Running Time Kiljong Park’s object-artifacts function as a catalytic medium that animates the otherwise static temporality of exhibition space, transforming it into a dynamic performance unfolding in real-time from the moment of its inauguration. In An Exhibition Walker, the artist crystallizes the organizational logic observed in elderly women’s ingenious modifications of strollers repurposed for recyclable paper collection. The companion piece, Hide Hide, Your Hair’s in Sight—another exhibition walker conceived specifically for this installation— incorporates elements appropriated from the artist’s personal bicycle and the utilitarian architecture of janitorial equipment, each component situated with calculated precision. In Seoul Scarecrow, memories and cinematic fragments are personified through the meticulous orchestration of carefully selected props, while botanical matter extends organically from one structural vertex. Hard Work Pays Off. employs a configuration of stratified linear elements to modulate the interplay between illumination and shadow, while An Eight-Way Wind on the Hill generates ephemeral thresholds that reconstitute themselves daily. These works function as temporal mechanisms that acknowledge visitors arriving at disparate chronological junctures, offering each participant a unique encounter determined by the variables of temporality and kinesthetic engagement.

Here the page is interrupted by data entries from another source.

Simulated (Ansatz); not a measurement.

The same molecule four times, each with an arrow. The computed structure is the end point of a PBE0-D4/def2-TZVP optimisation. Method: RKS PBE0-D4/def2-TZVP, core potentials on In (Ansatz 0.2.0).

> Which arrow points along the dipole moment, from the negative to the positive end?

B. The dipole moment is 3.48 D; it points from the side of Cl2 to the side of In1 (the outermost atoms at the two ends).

Open Stage Gimhongsok’s oeuvre resists taxonomic categorization by conventional media distinctions—such as painting, sculpture, drawing, sound, or performance—functioning instead as interactive interfaces. In this exhibition, particular emphasis lies on text, voice (narrative), and breath as invisible mechanisms that structure the experiential dimensions of his practice. Oval Talk is a multivalent piece that simultaneously operates as sound installation, sculptural object, and spatial intervention wherein the artist, pursuing the fabrication of a geometrically perfect sphere, constructs a mythological origin narrative for this form, translates this account into English, and articulates it through his own vocalization. Solitude of Silence presents a hyperrealistic anthropomorphic figure that manifests the visual semblance of a performer. The artist’s textual declarations regarding the subject’s professional identity, chronological age, contextual circumstances, and the transactional conditions established between artist and subject provoke critical interrogation of hierarchical structures, ethical considerations, and labor politics intrinsically embedded within the work’s conceptual framework. Public Blank comprises a diptych of textual components and graphic renderings that propose an alternative paradigm for immaterial public art, diverging from conventional sculptural interventions deployed for urban aesthetic enhancement in favor of positioning individual action as its constitutive element. 8 Breaths juxtaposes three autobiographical texts authored by the artist with morphologically identical sculptural forms, illuminating the complex and multilayered nature of his practice—one that systematically resists reductive categorization.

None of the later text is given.